You can also stack several D-branes together. “When you put a lot of D-branes on top of each other,” Polchinski said, “they'll start to warp space and eventually they'll form a black brane—a black hole that's extended in more dimensions.”

In fact, it was by comparing the background-space perspective and the vase perspective at a black brane that Maldacena first discovered AdS/CFT: the idea that took down any last shred of invariance among strings, particles, and dimensions, the idea that demonstrated exactly how the holographic principle works.

“Maldacena's duality showed that gauge theory, which we thought we understood really well, and string theory, which we didn't understand very well at all, are really the same theory,” Polchinski said. “That's tremendously striking. It's the deepest thing we know about gravity.”

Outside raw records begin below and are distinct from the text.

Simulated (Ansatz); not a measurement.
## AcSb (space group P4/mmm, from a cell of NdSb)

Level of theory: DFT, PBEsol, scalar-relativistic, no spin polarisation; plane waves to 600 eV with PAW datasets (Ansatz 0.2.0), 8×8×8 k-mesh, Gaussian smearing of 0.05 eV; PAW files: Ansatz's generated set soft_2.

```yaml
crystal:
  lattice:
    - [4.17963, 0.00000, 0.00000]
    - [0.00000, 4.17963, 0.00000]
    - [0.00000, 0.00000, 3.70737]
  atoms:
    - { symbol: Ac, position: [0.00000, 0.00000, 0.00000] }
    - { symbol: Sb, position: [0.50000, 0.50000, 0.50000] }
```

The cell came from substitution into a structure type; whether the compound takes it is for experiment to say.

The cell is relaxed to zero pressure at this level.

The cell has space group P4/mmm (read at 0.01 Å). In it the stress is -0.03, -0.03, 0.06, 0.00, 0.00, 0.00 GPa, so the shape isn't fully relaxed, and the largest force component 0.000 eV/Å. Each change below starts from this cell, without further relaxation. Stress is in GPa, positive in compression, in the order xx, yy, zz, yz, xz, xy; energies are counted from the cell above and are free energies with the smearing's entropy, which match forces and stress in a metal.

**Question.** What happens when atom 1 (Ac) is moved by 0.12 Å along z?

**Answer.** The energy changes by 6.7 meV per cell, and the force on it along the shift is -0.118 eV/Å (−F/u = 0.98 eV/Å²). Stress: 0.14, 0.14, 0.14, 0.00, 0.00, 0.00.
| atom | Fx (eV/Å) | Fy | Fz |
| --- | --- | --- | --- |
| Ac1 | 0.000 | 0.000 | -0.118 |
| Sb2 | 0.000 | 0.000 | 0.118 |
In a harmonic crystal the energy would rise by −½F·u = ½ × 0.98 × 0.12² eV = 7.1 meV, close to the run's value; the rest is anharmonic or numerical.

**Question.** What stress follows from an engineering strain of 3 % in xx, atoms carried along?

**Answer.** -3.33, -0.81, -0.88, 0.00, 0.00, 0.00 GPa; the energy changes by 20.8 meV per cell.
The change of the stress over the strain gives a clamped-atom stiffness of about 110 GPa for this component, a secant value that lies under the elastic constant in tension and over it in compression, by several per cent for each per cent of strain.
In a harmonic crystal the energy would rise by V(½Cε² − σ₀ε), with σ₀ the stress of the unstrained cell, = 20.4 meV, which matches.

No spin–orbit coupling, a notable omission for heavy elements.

Deepest thing we know about gravity
, I scribbled.
That it emerges as a holographic projection. That it's an illusion. That it's not real.

“Does that mean that quantum physics and spacetime are two ways of looking at the same thing?” I asked.

“Well, there's a tension between the two, and holography means that quantum mechanics wins,” he said. “The quantum framework survives unmodified. What changes is the nature of spacetime.”

“Because it's no longer invariant?”

“That's right,” Polchinski said. “Spacetime is no longer fundamental.”

Polchinski's discovery of D-branes not only led to AdS/CFT, it also fueled the so-called second superstring revolution. The first revolution occurred back when Schwarz and Green realized that string theory was a theory of quantum gravity. It was a major leap forward—until they found themselves burdened with five theories of quantum gravity, waiting for another revolution.

The second revolution kicked off in 1995 when Ed Witten suggested that all five string theories might be different aspects of a single theory, which he dubbed M-theory. But it wasn't until Polchinski discovered D-branes that he could prove it.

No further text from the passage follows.